High CPU usage

Hello,

I am using a C++ interface with the USRP2 board. I found the CPU usage
is about 30% for dual core 3.2G CPU with 5M sample frequency while about
60% usage for 20M sample frequency. I am just keep running the
rx_sample() function without any other operation. Is this CPU usage
normal? I think it is too high. Is there any method to optimize it?

On Thu, Feb 24, 2011 at 12:20 AM, peng senl [email protected]
wrote:

Hello,

I am using a C++ interface with the USRP2 board. I found the CPU usage is about
30% for dual core 3.2G CPU with 5M sample frequency while about 60% usage for 20M
sample frequency. I am just keep running the rx_sample() function without any
other operation. Is this CPU usage normal? I think it is too high. Is there any
method to optimize it?

The legacy driver or UHD? Are you using 32-bit complex floats or
16-bit complex shorts for you data?

I’d be very interested to hear your benchmarking of the different
types here. That is UHD/32fc vs. USRP2/32fc and UHD/16sc vs.
USRP2/16sc. Also, UHD/32fc vs. UHD/16sc.

One of the issues is that the samples are coming over the wire in
16-bit shorts and must be converted from big to little endian and then
from short to float. There is some vectorization we can do for this
(SIMD stuff) to speed up both parts of this conversion. Having played
with it in the USRP2 driver (pre-UHD), I remember seeing a 20%
improvement by vectorizing the endian and short to float conversions.
You could potential squeak even more out of it.

I’m not sure, but Josh might have already vectorized this process in
UHD. If not, I’m sure he will soon.

Tom

The legacy driver or UHD? Are you using 32-bit complex
floats or
16-bit complex shorts for you data?

In my case, I am using GNU Radio with USRP2 in C++.
The CPU usage for 5MHz is 30% with 3.2 G duo core CPU and around 70% for
20MHz sample frequency.

I’d be very interested to hear your benchmarking of the
different
types here. That is UHD/32fc vs. USRP2/32fc and UHD/16sc
vs.
USRP2/16sc. Also, UHD/32fc vs. UHD/16sc.

I just read data coming over the Ethernet. I did not even convert from
big to little endian or convert data to other format. So I try to
minimize the operations. But I still get such a high CPU usage. I
wondering is it possible to simplify the data receive operations.

On Fri, Feb 25, 2011 at 3:47 PM, peng senl [email protected]
wrote:

I’d be very interested to hear your benchmarking of the
different
types here. That is UHD/32fc vs. USRP2/32fc and UHD/16sc
vs.
USRP2/16sc. Also, UHD/32fc vs. UHD/16sc.

I just read data coming over the Ethernet. I did not even convert from big
to little endian or convert data to other format. So I try to minimize the
operations. But I still get such a high CPU usage. I wondering is it
possible to simplify the data receive operations.

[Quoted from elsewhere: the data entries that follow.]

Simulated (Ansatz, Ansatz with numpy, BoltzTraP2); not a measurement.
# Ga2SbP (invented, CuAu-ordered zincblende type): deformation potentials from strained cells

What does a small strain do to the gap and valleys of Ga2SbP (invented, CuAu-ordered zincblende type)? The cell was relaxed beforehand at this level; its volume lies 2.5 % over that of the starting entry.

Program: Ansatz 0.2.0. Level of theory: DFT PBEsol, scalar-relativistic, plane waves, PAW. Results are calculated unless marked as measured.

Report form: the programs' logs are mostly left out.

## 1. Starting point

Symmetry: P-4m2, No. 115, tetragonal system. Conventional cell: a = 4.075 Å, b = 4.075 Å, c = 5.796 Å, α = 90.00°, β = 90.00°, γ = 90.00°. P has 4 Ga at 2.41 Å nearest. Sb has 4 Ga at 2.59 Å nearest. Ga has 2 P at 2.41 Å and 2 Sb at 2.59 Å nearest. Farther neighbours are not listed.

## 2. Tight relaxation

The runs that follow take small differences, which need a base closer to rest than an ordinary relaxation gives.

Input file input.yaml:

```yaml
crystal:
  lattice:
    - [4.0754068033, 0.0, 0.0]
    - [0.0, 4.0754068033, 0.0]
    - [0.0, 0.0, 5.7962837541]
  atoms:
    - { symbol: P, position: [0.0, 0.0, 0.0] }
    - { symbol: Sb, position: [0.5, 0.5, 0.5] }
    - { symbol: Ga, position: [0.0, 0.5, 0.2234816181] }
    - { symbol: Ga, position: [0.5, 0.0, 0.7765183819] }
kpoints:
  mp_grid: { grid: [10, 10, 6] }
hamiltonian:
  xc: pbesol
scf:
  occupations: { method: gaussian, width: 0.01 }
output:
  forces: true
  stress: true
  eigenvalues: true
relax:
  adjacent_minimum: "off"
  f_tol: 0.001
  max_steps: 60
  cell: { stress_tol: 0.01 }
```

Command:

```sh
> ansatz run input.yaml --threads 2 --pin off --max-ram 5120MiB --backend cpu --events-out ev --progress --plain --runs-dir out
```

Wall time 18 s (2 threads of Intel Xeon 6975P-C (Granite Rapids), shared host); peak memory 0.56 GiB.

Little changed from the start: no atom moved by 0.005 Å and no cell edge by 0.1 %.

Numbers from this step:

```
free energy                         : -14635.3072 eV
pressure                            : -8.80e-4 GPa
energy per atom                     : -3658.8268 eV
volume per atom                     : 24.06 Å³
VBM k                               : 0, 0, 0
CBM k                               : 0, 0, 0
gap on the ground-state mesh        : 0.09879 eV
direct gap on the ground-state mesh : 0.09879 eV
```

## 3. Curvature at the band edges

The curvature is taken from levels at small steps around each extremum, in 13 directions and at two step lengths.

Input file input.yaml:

Ok, that didn’t answer my question at all. HOW are you reading them from
the
Ethernet port? Which function are you calling in the USRP2 library to do
this? Or which GNU Radio usrp2_source_XXX are you using
(usrp2_source_32fc
or usrp2_soruce_16sc)?

Tom

p { margin-bottom: 0.08in; }

Hello Tom,

Here is how I collect the data:

I am using the example
rx_streaming_samples.cc to collect data. I disabled the function
copy_u2_16sc_to_host_16sc() in the example.

I think the program keeps calling bool
ok = rx_nop_handler::operator()(items, nitems, metadata) to return
the pointer of the received meta data array.

There is a background thread
usrp2::impl::bg_loop() running in real time. This function calls
“d_eth_buf->rx_frames(this, 100); ” to get the data out from
the ethernet buffer. That is basically what this program does.

Do you think the CPU usage is normal?
I also notice that the block timeout is 100ms. Is there a reason for
doing this?

— On Sun, 2/27/11, Tom R. [email protected] wrote:

From: Tom R. [email protected]
Subject: Re: High CPU usage
To: “peng senl” [email protected]
Cc: [email protected]
Date: Sunday, February 27, 2011, 4:37 PM

On Fri, Feb 25, 2011 at 3:47 PM, peng senl [email protected]
wrote:

The legacy driver or UHD? Are you using 32-bit complex

floats or

16-bit complex shorts for you data?

In my case, I am using GNU Radio with USRP2 in C++.

The CPU usage for 5MHz is 30% with 3.2 G duo core CPU and around 70% for
20MHz sample frequency.

I’d be very interested to hear your benchmarking of the

different

types here. That is UHD/32fc vs. USRP2/32fc and UHD/16sc

vs.

USRP2/16sc. Also, UHD/32fc vs. UHD/16sc.

I just read data coming over the Ethernet. I did not even convert from
big to little endian or convert data to other format. So I try to
minimize the operations. But I still get such a high CPU usage. I
wondering is it possible to simplify the data receive operations.

Ok, that didn’t answer my question at all. HOW are you reading them from
the Ethernet port? Which function are you calling in the USRP2 library
to do this? Or which GNU Radio usrp2_source_XXX are you using
(usrp2_source_32fc or usrp2_soruce_16sc)?

Tom